My friend gave me this and I know there is some problem with this, but what?
Any help will be appreciated.
This is simply wrong because the expression $$ x+x+\cdots+x\quad(x\text{ times}) $$ does not make sense unless $x$ is an integer. For instance if $x=2.5$, then what is $2.5+\cdots+2.5$ ($2.5$ times)? Furthermore, you cannot differentiate term-by-term since the number of terms also depends on $x$.
Note that also $$x^2=1+1+\cdots + 1\quad (x^2 \text{ times})$$ where the right-hand side has derivative zero. This means that everything has derivative $0$ because $f(x)=1+\cdots + 1$ ($f(x)$ times) for any function $f$ according to this logic.
In your second line, you are treating $x$ as a constant, which is where you go wrong.
If you really want to take multiplication as repeated addition, then $x^2$ should be written as $x \times x$, and then differentiated using the chain rule.
$\frac{d}{dx} (x \times x) = \big(\frac{d}{dx} x \big) \times x + x \times \big(\frac{d}{dx}x\big) = x + x = 2x$.
You miss one of them when you say $\text{x times}$, where you are assuming $x$ to be constant, whereas it is a variable.
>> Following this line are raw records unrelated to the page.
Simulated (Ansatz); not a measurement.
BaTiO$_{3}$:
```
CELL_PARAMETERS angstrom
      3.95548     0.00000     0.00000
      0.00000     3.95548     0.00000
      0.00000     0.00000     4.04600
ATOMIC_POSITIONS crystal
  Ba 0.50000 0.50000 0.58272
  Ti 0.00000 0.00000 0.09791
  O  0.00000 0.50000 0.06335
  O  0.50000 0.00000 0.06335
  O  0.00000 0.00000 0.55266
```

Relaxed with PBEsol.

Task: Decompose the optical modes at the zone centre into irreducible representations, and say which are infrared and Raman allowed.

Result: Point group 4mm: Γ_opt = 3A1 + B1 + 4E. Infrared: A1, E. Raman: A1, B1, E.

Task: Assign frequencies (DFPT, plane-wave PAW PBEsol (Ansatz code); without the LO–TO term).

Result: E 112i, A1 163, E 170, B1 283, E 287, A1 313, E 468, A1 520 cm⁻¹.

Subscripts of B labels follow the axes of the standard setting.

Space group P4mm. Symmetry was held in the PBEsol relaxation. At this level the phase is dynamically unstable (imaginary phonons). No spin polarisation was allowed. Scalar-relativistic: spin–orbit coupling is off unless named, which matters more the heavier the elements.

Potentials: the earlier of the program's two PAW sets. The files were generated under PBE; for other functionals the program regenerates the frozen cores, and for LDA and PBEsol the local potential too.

You cannot differentiate since the number of summands depends on $x$. Moreover, if you differentiate in such a manner the second equation, you will get $0=2$.
your first equal is true only for integer X.and so with attention to define of differentiate we can not differentiate form this equal(your equal must be true at an interval at least , it must be true at a neighberhood )